On 10/30/2013 12:05 PM, Daniel Vetter wrote:
On Wed, Oct 30, 2013 at 7:11 PM, Ian Romanick <idr@xxxxxxxxxxxxxxx> wrote:
test coverage of the existing code _before_ starting a feature instead
of when the patches are ready for merging should help a lot, before
everyone is invested into patches already and mounting rebase pain looms
large.
Yeah, that would be a great way to bring up new people. The problem is
a bit that on the kernel side we have a few disadvantages compared to
mesa: We don't have a nice spec and we also don't have a fairly decent
reference implementation (the nvidia blob). So ime writing kernel
tests is much more open-ended than reading a gl extension spec and
just nocking off all the new enums and api interface points.

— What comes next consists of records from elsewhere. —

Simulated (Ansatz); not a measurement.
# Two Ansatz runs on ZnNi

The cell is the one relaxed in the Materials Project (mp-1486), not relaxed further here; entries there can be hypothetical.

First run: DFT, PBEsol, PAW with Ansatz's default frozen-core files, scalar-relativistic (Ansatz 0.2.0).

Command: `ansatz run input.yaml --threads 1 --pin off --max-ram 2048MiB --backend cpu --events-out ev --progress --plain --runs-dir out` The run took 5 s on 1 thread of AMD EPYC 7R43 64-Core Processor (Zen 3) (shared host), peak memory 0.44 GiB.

Writing *meaningful* GL tests is much more open-ended than reading a gl
spec and knocking off each item. To really test some GL features, you
must be exceedingly clever and even have an understanding of the underlying
hardware implementation to test the significant corner cases. In that
sense, it's not too different from writing a kernel test case.
My comment is intended to be positive rather than a negative correction.
The Mesa team frequently succeeds at creating good test coverage of
new GL features despite the difficulty. That fact hopefully confirms it
will be possible for the kernel team too.